The Hillwood museum in Washington DC is a large estate with its own name, acres of gardens and a sumptuous collection of domestic and foreign art. The 37-year-old Hillwood museum was the home of Post cereal heiress Marjorie Merriweather Post and one of the country's top art collector's museums featuring one of the biggest collections of imperial Russian art outside of Russia.

Located next to Rock Creek Park, north of Cleveland Park, Hillwood is a 25-acre property of woodlands and gardens. The mansion is Georgian-style, designed in 1926 and expanded by Post to an American country house tradition, of which many homes in the area were designed as large, spacious summer and weekend homes near the city.

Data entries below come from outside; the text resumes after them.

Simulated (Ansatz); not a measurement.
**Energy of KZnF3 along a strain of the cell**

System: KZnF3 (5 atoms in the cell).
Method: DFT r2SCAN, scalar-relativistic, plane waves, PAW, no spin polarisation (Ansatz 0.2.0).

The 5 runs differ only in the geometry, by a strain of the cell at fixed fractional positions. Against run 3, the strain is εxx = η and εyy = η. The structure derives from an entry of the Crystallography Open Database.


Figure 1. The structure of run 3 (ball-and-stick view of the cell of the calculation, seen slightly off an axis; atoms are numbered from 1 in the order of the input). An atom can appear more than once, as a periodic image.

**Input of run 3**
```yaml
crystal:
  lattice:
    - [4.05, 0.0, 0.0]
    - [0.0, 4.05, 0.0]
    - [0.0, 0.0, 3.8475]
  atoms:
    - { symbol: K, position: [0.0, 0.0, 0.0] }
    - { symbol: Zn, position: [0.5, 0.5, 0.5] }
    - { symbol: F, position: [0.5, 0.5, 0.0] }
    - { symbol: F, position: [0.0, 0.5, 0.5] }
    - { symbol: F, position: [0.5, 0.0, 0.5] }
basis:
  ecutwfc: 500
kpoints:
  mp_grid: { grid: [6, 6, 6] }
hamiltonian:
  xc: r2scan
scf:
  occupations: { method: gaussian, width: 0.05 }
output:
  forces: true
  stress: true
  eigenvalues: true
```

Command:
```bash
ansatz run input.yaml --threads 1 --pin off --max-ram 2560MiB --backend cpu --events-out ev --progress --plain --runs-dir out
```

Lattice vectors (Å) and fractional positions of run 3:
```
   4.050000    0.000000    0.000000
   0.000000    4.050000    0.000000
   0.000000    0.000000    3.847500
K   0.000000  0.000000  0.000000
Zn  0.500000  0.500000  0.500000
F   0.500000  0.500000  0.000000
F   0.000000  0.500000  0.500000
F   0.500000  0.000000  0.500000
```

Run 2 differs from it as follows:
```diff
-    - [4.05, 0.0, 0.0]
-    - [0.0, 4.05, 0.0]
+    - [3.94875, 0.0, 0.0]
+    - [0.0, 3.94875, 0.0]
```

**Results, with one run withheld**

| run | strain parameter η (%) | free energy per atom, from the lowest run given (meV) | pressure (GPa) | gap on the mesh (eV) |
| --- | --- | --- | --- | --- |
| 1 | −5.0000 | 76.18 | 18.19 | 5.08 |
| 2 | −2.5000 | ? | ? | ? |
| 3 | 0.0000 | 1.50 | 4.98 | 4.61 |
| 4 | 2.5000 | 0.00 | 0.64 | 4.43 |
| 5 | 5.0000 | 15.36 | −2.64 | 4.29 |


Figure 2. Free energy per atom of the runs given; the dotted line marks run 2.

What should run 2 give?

Post, a famous businesswoman and New York socialite, was an avid collector as many wealthy socialites of her time were. She filled her homes in Manhattan, upstate New York, Florida and her yacht with decorative pieces, leaning towards French design and furnishings. It wasn't until she went to live in the former Soviet Union with her third husband, who was the American ambassador in 1937-1938, that she discovered her affinity for Russian imperial artistic expressions.

Much was being sold during the political turmoil of the time. She collected a large amount of its decorative pieces, including silver, textiles, porcelains and other Russian icons, including many of the famed Russian Fabergé eggs, which are now on rotating display at Hillwood.

Post bought the house in 1955 as her residence and place to display all the art she gathered from her travels abroad, with intentions of turning it into a museum. She hired a curator and museum expert to help her organize and establish it as a museum. When she passed away in 1973, she bequeathed the museum to the public.

Post's art collection numbers around 16,000 objects, many of which focus on 18th and 19th century Russian art as well as 18th century French decorative arts. There are Beauvais tapestries, two Imperial Easter Eggs by Carl Fabergé, the diamond crown worn by Empress Alexandra during her wedding to Nicholas II, and a collection of dresses and clothing worn by Post and her family.

The gardens, too, are separated in different distinguishing “rooms," including a French parterre, a rose garden, a lunar lawn, a Japanese garden, cutting garden and greenhouses.

HelloWashingtonDC Tip: Make sure to wear comfortable walking shoes for your tour, and if you can, set aside at least three hours, especially during warmer months. The museum provides Baby Bjorns, wheelchairs and waterproof picnic blankets for no charge.